Many liberal Democrats had complained from the very beginning that privatizing mental health services was a bad idea. But it was Keenan's decision to join them that ultimately did the plan in. Last spring, Keenan cast the deciding Senate vote in favor of canceling the state's five-year, $40 million contract with Magellan. He sponsored a bill creating a Mental Health Advisory Council to figure out how to handle mental health needs, especially for poor people, in the long run. That council is now in the midst of its deliberations--and Keenan is the chairman.
For the moment, there is no crisis. The failed experiment is over, the state Human Services Department is insuring Magellan's previous clients on a traditional fee-for-service basis, and there is enough money in the treasury to pay the bills for the foreseeable future. But few see the current arrangement as more than a stopgap, so it is up to Keenan and his council to decide what comes next. The legislature does not meet in regular session again until 2001, so they have a full year to prepare their recommendations.
One move that will not be made is a return to full-scale managed care. The 1997 effort was the single largest mental health privatization in U.S. history, and there is consensus now that it was simply too massive and sprawling to work effectively. It was also fiscally questionable: The contract provided subsidized coverage to all Montanans earning less than 200 percent of the poverty rate, a threshold that potentially included more than one-third of the population. Many believe a different private vendor with a different contract might have succeeded, but no one seems interested in proving that now. The more likely next step is limited managed-care arrangements for specific areas of treatment, such as substance abuse, but with a carefully monitored fee-for-service operation remaining in place.

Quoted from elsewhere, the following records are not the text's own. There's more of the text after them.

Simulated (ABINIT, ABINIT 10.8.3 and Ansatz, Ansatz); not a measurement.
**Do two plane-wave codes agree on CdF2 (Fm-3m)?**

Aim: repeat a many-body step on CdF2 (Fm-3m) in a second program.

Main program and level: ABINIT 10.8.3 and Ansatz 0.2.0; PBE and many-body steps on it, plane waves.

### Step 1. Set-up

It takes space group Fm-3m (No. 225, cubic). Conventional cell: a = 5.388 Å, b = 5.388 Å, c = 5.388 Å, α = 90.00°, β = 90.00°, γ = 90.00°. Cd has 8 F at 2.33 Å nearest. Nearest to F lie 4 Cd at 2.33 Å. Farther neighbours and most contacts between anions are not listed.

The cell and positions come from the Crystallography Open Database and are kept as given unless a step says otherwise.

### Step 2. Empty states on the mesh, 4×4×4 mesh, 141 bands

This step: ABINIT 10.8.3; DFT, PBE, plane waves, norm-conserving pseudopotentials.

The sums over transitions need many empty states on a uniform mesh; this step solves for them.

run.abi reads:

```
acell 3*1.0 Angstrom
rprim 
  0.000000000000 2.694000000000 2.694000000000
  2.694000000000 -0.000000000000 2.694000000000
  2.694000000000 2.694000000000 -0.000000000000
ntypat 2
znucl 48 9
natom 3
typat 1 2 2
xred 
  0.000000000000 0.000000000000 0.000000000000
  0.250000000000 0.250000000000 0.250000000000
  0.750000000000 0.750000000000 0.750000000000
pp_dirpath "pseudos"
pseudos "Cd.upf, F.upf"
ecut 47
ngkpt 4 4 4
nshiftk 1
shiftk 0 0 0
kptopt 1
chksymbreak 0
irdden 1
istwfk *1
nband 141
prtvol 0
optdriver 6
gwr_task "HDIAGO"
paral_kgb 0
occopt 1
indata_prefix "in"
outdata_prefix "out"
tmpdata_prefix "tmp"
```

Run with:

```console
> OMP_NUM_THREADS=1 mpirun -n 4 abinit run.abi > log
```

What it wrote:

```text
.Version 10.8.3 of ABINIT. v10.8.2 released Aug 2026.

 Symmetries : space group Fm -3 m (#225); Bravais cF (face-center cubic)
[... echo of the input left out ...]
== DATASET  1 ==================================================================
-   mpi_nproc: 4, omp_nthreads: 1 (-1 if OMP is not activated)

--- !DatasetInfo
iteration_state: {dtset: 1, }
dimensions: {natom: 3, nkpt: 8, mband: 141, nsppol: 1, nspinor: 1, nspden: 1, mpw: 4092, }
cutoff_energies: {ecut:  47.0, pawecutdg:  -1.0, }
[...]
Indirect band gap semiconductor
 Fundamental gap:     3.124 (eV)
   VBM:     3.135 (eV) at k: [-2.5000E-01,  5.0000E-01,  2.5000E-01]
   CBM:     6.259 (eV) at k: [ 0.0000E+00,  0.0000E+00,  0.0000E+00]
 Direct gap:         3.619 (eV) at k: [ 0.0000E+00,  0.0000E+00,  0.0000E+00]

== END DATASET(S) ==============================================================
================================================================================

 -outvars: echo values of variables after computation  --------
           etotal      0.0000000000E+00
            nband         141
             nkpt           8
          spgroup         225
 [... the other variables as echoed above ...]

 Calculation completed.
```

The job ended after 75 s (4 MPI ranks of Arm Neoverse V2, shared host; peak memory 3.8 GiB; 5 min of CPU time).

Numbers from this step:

Whatever the ultimate choice is, Bob Keenan's political life will never be quite the same. Two years ago, he claimed no particular expertise in mental health; now he is the state's point man on the subject. In fact, he has evolved into something of a crusader, treating the advisory council and its duties as a "passion of mine" and a long-term moral commitment. He has concluded, reluctantly, that whatever the desirability of private solutions may be in theory, mental illness is not a problem that government can simply walk away from.
Some of Keenan's conservative allies worry that he has gone a little soft on social policy; some on the other side, though, seem pleasantly shocked. "I envisioned this bull in a china shop, to the right of Attila the Hun," says veteran Democratic Senator Mignon Waterman. "It didn't work out that way."